David Vilkomerson introduced the speaker, Walter Frank, a teacher and author of several books on political history, including Understanding the Constitution, in 2012; Law and the Gay Rights Story, in 2014; and recently, at the end of 2019, Do We Have a Center, an analysis of the 2016 presidential election. His talk continued this analysis and was entitled “Trump 306, Clinton 232, and its Implications for 2020.”
Walter Frank began by reviewing why – by the measures of conventional wisdom – Donald Trump should have lost the election: He was outspent, 2:1; Hillary Clinton had a stronger “ground game”; newspapers widely endorsed Clinton; Clinton had “star supporters” including the sitting president and almost all of Hollywood; Clinton won the debates; and Trump had a scandal-full past and a scandalous tape recording that, most people thought, would hurt his election chances severely.
So how did he win?
In short, as usual with battles won by a weaker side, by superior strategy and tactics.
He cemented support of a significant ally, Evangelicals – naming an eminent Evangelical, Michael Pence, as his running mate, and ensuring Evangelical support by promising to name Supreme Court justices who might overturn Roe v. Wade and would oppose gun control. It worked – Evangelical support went to 85% from 75% for Romney in the 2012 election.

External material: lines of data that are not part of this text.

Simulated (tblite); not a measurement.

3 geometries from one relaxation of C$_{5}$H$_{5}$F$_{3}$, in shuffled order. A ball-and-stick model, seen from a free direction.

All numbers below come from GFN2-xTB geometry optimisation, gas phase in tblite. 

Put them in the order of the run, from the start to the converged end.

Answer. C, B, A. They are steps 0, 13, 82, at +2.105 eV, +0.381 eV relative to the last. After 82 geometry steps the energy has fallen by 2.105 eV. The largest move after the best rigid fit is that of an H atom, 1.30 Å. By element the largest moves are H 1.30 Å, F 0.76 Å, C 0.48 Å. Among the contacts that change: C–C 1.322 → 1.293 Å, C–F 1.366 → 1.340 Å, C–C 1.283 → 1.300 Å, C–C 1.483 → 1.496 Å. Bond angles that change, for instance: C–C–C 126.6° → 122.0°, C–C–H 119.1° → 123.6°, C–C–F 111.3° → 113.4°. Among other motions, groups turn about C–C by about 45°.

Trump retained traditional Republican support by promising to achieve their long-sought goals: massive tax cuts and deregulation of business practices. That too worked – almost all Republicans, even the “never-Trumpers,” voted for Trump.
Trump focused on the dissatisfaction many traditionally Democratic voters expressed with the direction of the country, in particular the stalling of the American dream of rising prosperity. For them, he was an agent for change: a “non-politician,” direct, blunt and politically incorrect. His rallies, like rock concerts, with ardent audience participation ("lock her up"), made these voters feel part of a larger community. And the rallies drew extensive – and free – media coverage.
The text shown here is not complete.